Reuters, May 13 2011

By Paul Eckert

WASHINGTON (Reuters) – Recent blunt criticism of China’s human rights record from senior American officials must be matched with action to have any impact, rights advocates told lawmakers on Friday.

They said China’s ongoing crackdown against dissent predates uprisings in the Arab world and shows no sign of abating.

“What we have been seeing in recent weeks is a real ratcheting up in terms of the unlawfulness and the sheer thuggishness of the Chinese government’s and the security forces’ methods against its people,” Philem Kine, Asia researcher of the advocacy group Human Rights Watch, told a House of Representatives panel.
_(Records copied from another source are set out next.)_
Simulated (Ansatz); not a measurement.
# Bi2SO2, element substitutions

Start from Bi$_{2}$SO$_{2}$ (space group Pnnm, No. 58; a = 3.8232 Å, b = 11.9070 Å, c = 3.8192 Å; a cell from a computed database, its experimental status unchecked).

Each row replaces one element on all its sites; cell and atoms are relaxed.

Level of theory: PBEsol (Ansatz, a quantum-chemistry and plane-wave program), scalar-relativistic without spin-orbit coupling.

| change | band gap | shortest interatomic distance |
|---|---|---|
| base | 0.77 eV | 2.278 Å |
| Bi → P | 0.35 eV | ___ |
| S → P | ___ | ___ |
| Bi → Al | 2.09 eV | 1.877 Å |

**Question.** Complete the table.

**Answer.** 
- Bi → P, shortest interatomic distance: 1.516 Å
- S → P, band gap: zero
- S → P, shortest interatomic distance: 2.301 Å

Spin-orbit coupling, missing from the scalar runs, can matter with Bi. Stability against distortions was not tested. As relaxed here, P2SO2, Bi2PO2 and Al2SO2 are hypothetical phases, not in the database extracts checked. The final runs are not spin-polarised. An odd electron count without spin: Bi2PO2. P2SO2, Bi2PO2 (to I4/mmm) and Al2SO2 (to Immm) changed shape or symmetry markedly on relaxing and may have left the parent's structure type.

He said China’s attack on human rights dates back to before the 2008 Beijing Olympics and the crackdown demands a rethink of the “toothless” U.S. approach that separates rights from other issues and signals to the Chinese that they are not a core American interest.

“Human rights are taken out of the box once a year for a couple of days and then put back,” Kine told the Human Rights Subcommittee of the House Committee on Foreign Affairs.

“The Chinese government in recent years has run a cost-benefit ratio on repression and they have concluded that it pays,” he said.

WEAKNESS BREEDS DEFIANCE

Exiled 1970s democracy activist Wei Jingsheng told the hearing that official lawlessness and repression is rising in part because “the international community, particularly the U.S. government, is showing its weakness to the Chinese government due to economic interests.”

“This weakness has led, for a while now, to a rising defiance against the USA by the Chinese officials and the society at large,” said Wei.

China has jailed, detained or placed in secretive informal custody dozens of dissidents, human rights lawyers and protesters it fears will challenge Communist Party rule.

A party leadership succession in late 2012 is encouraging China to keep a hard grip on dissent, as is anxiety that anti-authoritarian uprisings in the Arab world might inspire similar movements on the Chinese mainland.

The crackdown prompted U.S. Secretary of State Hillary Clinton to label China’s human rights record “deplorable” in an April interview with the Atlantic Magazine published on Tuesday.

“They’re worried, and they are trying to stop history, which is a fool’s errand,” she said. “They cannot do it. But they’re going to hold it off as long as possible.”

Clinton and Vice President Joe Biden also raised human rights at the start of the annual U.S.-China Strategic & Economic Dialogue on Monday.

Kine recommended more coordination within the U.S. government and among allies to raise human rights as they relate to the rule of law and China’s credibility in trade, financial and other dealings.

“If the people who deal with China on trade, financial and defense matters raise concerns, the Chinese government will sit up and take notice,” said Kine.